Budgets are statements of financial resources set aside for specific activities in a given period of time. They are primarily devices to control an organization’s activities and so are important components of programs and projects. Budgets itemize income as well as expenditures and thus provide targets for such activities as sales, departmental expenses, or new investments.

Managers often use budget development as the process by which decisions are made to commit resources to various alternative courses of action. In this sense, budgets can be considered single-use plans in their own right.

ii. Standing Plans:

a. Policies:

A policy is a general statement designed to guide employees’ actions in recurring situations. It establishes broad limits, provides direction, but permits some initiative and discretion on the part of the supervisor. Thus, policies are guidelines. Some policies deal with very important matters, like those requiring strict sanitary conditions where food or drugs are produced or packaged. Others may be concerned with relatively minor issues, such as the way employees dress.

Policies are usually established formally and deliberately by top managers of the organization. Policies may also emerge informally and at lower levels in the organization from a seemingly consistent set of decisions on the same subject made over a period of time.

For example- if office space is repeatedly assigned on the basis of seniority, that may become organization policy. In recent years policy has also been set by factors in the external environment—such as government agencies that issue guidelines for the organization’s activities (such as requiring certain safety standards).

b. Procedures:

A procedure is a sequence of steps or operations describing how to carry out an activity. It is more specific than a policy and establishes a customary way of handling a recurring activity. Thus, less discretion on the part of the supervisor is permissible in its application. For example- the refund department of a large discount store may have a policy of “refunds made, with a smile, on all merchandise returned within seven days of purchase.”

The procedure for all clerks who handle merchandise returned under that policy might then be a series of steps like these- (1) Smile at customer. (2) Check receipt for purchase date. (3) Check condition of merchandise … and so on. Such detailed instructions guide the employees who perform these tasks and help insure a consistent approach to a specific situation.

In day to-day operation, the procedures help in the following manner:

1. Procedures bring uniformity in performing various actions because everyone has to follow same procedure for doing actions.

2. It helps in standardizing and streamlining day to day activities to maintain smooth functioning of the organization.

3. Procedures may also help in maintaining coordination, because every employee performs similar type of activity by using prescribed procedure for it.

4. Procedures also encourage delegation of authority to lower level manager, because procedure-based activities can easily be delegated to them.

c. Rules:

A rule is an established guide for conduct. Rules include definite things to do and not to do. There are no exceptions to the rules. An example of a rule is “No Smoking.” Managers frequently use rules when they confront a well-structured problem because they are simple to follow and ensure consistency. For example- rules about lateness and absenteeism permit supervisors to make disciplinary decisions rapidly and with a relatively high degree of fairness.

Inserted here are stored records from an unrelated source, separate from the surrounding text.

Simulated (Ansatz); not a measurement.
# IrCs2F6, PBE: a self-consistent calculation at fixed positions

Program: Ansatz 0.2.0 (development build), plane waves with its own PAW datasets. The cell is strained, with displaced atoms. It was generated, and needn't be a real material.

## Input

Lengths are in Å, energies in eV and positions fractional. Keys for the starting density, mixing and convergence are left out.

Distinction between Policies and Procedures:

The terms ‘policies’ and ‘procedures’ themselves explain their scope.

However, following are some criteria to differentiate them:

1. Basis of Formulation:

Policies are formulated on the basis of objectives of organization. Procedures are determined on the basis of work to be carried out for achieving those objectives.

2. Level of Formulation:

Policies are generally formulated by top management. Procedures are laid down at the lower level of management.

3. Comparative Status:

In the hierarchy of plans, policies occupy higher place. Procedures occupy lower place as compared to policies.

4. Focus Area:

Policies deal with functional aspects of management. Procedures deal with operational or administrative aspect of management.

5. Detailing of Instructions:

Policies are general statements which provide guidance to managers in decision making. Procedures are regarded as a detailed guidelines for performing activities.

6. Rigidity:

Policies are broad based providing a scope to the manager for using his skill and experience. Procedures are rigid and leave no scope for personal judgment.

7. Need of Skill in Application:

Policies encourage initiative of the managers, because they get opportunity for using their skill, experience and knowledge and personal judgment. Procedures do not help in developing initiative among the employees, because they do not leave scope for personal judgment.

Control-a process which ensures that actual performance is in conformity with planned performance, draws important link between planning and control. Planning frames organisational goals and objectives. For effective implementation of plans and achievement of these goals, organisation structure is designed, various official positions are staffed with people and training, motivation and leadership facilities are provided to them.

Once the implementation process starts, workers initiate the production activities. In doing so, they face problems which are solved by the supervisors or go unnoticed. The problems that go unnoticed may accumulate into major problems later on and endanger the entire planning process. This may mean-starting from the scratch.

All physical, human, financial and information resources which were used in framing the plans go waste, production schedules are disturbed, companies may lose markets, labour turnover rate may become very high, companies may, in fact, retrench the work force; the worst is, the company can go into liquidation.

To save enterprises from these problems, managers continuously watch the organisational activities to ensure that things planned are actually happening. There is constant follow up of planned activities to make things happen according to plans. “It means we must invest in developing a system for monitoring deviations from plans when they are occurring so that adjustments and corrective actions can be taken.”


Planning as a Function of Management 7. Features of a Good Plan:

A sound plan has the following features:

1. Integration:

A good plan integrates short-term requirements of the firm with the long- term requirements. Plans (short-term and long-term) should be oriented towards the overall organisational goals.

2. Market Research:

Planners should conduct market research before they frame plans. “What potential customers say they are going to do and what they end up doing may be two different things?” Plans should forecast market requirements through a well conducted market research.

3. Economy/Financial constraints:

A plan which relies too heavily on financial budgets may turn out to be a failure if the revenues do not arise as expected. Once the budgetary balance is disturbed, subsequent operations may get affected as plan is a sequence of cause and effect relationships. If it becomes imperfect, it can lead to cumulative problems. Future costs and benefits should be carefully analysed while designing organisational plans.

4. Co-ordination:

A sound plan should co-ordinate working of all the functional areas. If functional plans (or departmental plans) are not synchronised with organisational plans, organisation will fail to achieve its goals.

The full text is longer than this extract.